I had my second trainer session today and did okay. She explained and demonstrated the exercises I was confused about on my printed workout and then ran me through a different workout. I'm very glad that I decided to go with the 30 minute sessions. I don't think I could manage the 60 minute ones. The driveway was snow-covered when I got home so I cooled down by shoveling the little bit of snow and sprinkling salt. Yeah, cooled down. It was a good thing I had a hat or my ears would have blown off.

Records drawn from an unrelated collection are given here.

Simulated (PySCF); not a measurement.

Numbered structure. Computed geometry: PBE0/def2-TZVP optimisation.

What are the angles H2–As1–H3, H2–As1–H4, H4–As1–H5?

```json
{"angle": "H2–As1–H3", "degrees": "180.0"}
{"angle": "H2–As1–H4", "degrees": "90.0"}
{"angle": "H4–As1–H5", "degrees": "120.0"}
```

After my post-workout shower I sat down on the couch to watch a movie and knit. I looked at the Keltic Beanie, how many rows I had knitted and how many were left to knit, then at the yarn left on the ball, and knew I was in trouble. Luckily I have another "onesie" skein of the same yarn, different color, so I wound that into a ball and started knitting one round of the new yarn and one of the old one. I hope it doesn't look too wrong because I really don't want to have to frog it back and start over. If I do decide it's too wrong I'll frog back to the ribbing and then alternate the colors on the hat body. I even went down a needle size to conserve yarn because I'm a loose knitter. My stitches are loose, I mean. I know what you were thinking. Tsk.
On my way home from the Y this afternoon I stopped at Once Upon a Child to sell them the umbrella stroller and a pair of snowpants that doesn't fit anyone anymore. They wouldn't take the car seat base and I'm confident that Goodwill won't take it either since they wouldn't take the stroller. I suppose I'll end up putting it on FB Marketplace. Oh, I just had a thought, I can put it on NextDoor.com to see if anyone in the neighborhood needs one. That's what I'll do. Good thinking, Barbara.
24 January--Tropical Obsession.
Driving on the narrow road that
traces the southern end of the island, there isn't much to see. The Solar Salt
works is just about the biggest thing on the horizon with its long conveyor to load the white salt into cargo
ships. Beyond the salt mountains there are no more houses, only what look like
fisherman's shacks made of old boat planks and billboard parts, and the slave
huts. At each cluster of huts, red and white, is also an obelisk. The red and
white obelisks aren't the only ones on the island; there are half a dozen of
them ranged on the extreme southern shore. Mariners used to use them, line them
up in certain order to sail into the correct patch of shoreline to pick up or
drop cargo. Manning sat in the arrow of shade cast by the obelisk at Red Slave,
a small pile of cigarette butts at
his side. His eyes were slits as he squinted offshore straining to get a
glimpse of the Santa Marta, one of the boats that came over every week from
South America laden with fruits and vegetables
for the island's tables. He had met Santiago at what some called the Venezuelan
Fruit Temple, a twenty by thirty foot area with a peaked cement roof supported
by Doric columns at the pier in the center of town.
Today's toss was some old placemats that came to light when I was looking for Christmas napkins, a poncho that Durwood's mom had that I've always thought was hideous, and an old electric alarm clock, one with a dial not digital. Wonder if anyone remembers how to tell time that way. And I carried up the last two totes of Mom's pictures, one at a time, since I'm such a nice sister so my baby brothers don't have to carry them upstairs. Time to turn on the electric blanket and pull it up to my ears. Goodnight.
--Barbara
1 comment:
Glad you've got that electric blanket. It's got to be hard to climb out from beneath it in the cold morning. Bundle up good when you go out for your writing date. You're brave to venture out at all.